If this is your first time dipping into the Animorphs Re-Read, I strongly suggest you head back to the beginning and start there unless you’re already familiar with the books. Alternatively, check out our new and improved Animorphs Re-Read index for a list of every post in the series.
I see everyone survived last week’s bout of ghostwriting. Excellent! Today’s offering isn’t ghostwritten, at least according to Wikipedia, but it still stands out by virtue of featuring the best illustration in the history of science fiction. You’ll see what I mean in a minute.
The Animorphs fandom seems to be of two minds about the more space opera-ish aspects of the series. Some people like all of the Ellimist-as-cosmic-puppetmaster stuff, while others feel that it’s just a distraction from the far more interesting story of aliens invading the Earth. I’m sort of in the middle; I like the Ellimist elements (see what I did there) when they directly support the main plot, but I’m not as fond of them when they start taking center stage. In The Attack, they take center stage.
As does this phenomenal illustration:
Goddamn. Where do I even start?
I haven’t mentioned the illustrations up to this point, mostly because my editions of the books never had them and they carry no nostalgic weight for me, but this one demands to be talked about. It demands to be examined, to be appreciated, to have articles published about it in respectable journals of art criticism. Just look at it. You’ve got everyone in morph except for Ax because why wouldn’t you want a big blue centaur in there, there are some sort of lego towers in the background, and everyone’s attacking a guy made of magma.The fact that Rachel is hilariously short for a grizzly bear on its hind legs is just the icing on the cake. Scale? WHO NEEDS SCALE WHEN YOU’VE GOT MAGMA PEOPLE. Oh, and Tiger-Jake in the illustration is copy-pasted from Tiger-Jake on the cover, which just makes the only thing even better.
Lest you doubt the sincerity of my love for this work of artistic genius, let me reiterate that I am totally serious here. This thing is gloious, and I will personally write a thank-you sonnet to whoever can hook me up with a framed copy.

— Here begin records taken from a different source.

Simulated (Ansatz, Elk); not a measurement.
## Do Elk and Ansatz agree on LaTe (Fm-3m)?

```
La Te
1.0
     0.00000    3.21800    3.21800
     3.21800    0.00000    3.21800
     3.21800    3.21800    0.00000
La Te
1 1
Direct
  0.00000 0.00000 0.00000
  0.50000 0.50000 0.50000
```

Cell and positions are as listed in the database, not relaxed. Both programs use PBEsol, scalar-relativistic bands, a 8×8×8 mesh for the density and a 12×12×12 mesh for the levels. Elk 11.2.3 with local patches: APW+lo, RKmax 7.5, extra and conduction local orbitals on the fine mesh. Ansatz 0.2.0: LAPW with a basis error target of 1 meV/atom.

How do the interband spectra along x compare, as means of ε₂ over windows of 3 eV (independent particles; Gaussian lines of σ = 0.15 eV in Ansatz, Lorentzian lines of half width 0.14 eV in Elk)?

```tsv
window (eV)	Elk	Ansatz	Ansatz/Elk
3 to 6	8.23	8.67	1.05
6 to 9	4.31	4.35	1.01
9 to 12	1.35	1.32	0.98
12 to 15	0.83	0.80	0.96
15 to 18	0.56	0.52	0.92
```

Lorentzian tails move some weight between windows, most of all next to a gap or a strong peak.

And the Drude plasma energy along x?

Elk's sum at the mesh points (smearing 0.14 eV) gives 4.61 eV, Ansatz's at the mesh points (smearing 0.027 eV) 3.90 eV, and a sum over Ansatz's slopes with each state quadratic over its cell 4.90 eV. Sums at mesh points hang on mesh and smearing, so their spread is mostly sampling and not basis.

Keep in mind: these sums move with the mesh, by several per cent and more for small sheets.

But I should probably talk about the rest of the book now.
(Oh god I just realised Magma Guy has Wolerine claws.)
The book kicks off with Jake dreaming about the time he saw that big weird alien thing in book 6, when the Yeerk in his head was dying:
A creature. Or a machine. Some combination of both. It had no arms. It sat still, as if it were bolted down, on a throne that was miles high. It could not move, and yet the power that flowed from it was like a hurricane of energy.
Say what you will about this stuff, the description of Crayak is pretty cool. (Also that thing is called Crayak. I can’t remember if I’ve mentioned that yet.)
The plot begins shortly after this. The kids are at a showing of The Lion King (the stage one, not the movie one) when the Ellimist appears in his usual you-weren’t-doing-anything-important-anyway style by freezing time. Instead of appearing in his usual form, he shows up as Beth, one of their classmates:
“I have chosen this form for a reason,” the Ellimist said in the girl’s voice. “I come today on a humble mission. I wanted a humble form. One that would not evoke feelings of dread or awe or reverence from you.”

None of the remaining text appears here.